I recently happened upon an old Popular Mechanics magazine from the 1950s. It dealt extensively with automotive topics. It struck me how much people had to know about their car's inner workings to properly maintain it. Today, you really don't have to know what kind of spark system your car has, or what kind of plugs it uses, or what kind of fuel delivery system it has. You don't have to clean varnish out of the carbuerator every year, or have the piston rings done at 60k miles. You don't have to replace the plugs and points every 10k miles. Just keep gas in it, make sure you change the oil, and take it somewhere for minor maintenance every year or two.
Cars have swung too far in that direction. More and more, they're getting to a "no user-serviceable parts" state. You're expected to bring the car to the expensive dealer for everything, or just replace the car when big maintenance is required. Recently, one of the headlights on my wife's car burned out. I checked the manual, it said to turn the steering wheel all the way to the opposite side, remove a couple clips, pull the fender liner back, and reach up and in to remove & replace the bulb.

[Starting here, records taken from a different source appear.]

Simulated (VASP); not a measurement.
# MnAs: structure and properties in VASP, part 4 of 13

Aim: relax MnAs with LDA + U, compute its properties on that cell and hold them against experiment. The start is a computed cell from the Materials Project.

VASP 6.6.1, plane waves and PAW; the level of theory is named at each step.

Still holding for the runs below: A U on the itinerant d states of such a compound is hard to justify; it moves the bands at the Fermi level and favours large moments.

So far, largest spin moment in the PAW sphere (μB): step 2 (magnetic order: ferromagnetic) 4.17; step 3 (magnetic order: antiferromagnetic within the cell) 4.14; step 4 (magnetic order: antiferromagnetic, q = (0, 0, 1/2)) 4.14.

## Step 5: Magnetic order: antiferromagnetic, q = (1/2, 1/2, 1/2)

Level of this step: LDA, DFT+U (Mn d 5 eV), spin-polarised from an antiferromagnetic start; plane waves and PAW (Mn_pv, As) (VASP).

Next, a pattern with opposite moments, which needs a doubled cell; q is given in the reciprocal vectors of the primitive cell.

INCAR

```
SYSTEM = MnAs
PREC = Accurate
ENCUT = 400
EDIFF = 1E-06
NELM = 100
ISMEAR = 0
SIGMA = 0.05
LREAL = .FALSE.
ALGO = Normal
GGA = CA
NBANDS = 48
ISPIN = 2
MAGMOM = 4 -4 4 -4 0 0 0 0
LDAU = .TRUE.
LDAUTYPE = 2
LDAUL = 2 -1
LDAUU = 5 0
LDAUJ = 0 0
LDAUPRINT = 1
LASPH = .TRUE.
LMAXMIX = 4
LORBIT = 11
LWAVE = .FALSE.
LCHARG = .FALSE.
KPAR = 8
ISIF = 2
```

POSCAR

I spent 30 minutes in the driveway attempting to follow those instructions, but the liner would not move far enough for me to get my arm in there. Finally I relented, spent 15 minutes putting it back together, and sent my wife to the dealer. It took the dealer 45 minutes to do, and they had to remove the wheel completely (the new bulb & labor were covered under warranty). IMO, this is a ridiculous amount of work required to replace a light bulb.
Chrysler PT Cruiser? The battery is buried behind the right front suspension. There's a couple terminals located under the hood if you have to jump the car, but good luck replacing the battery in the Sears parking lot.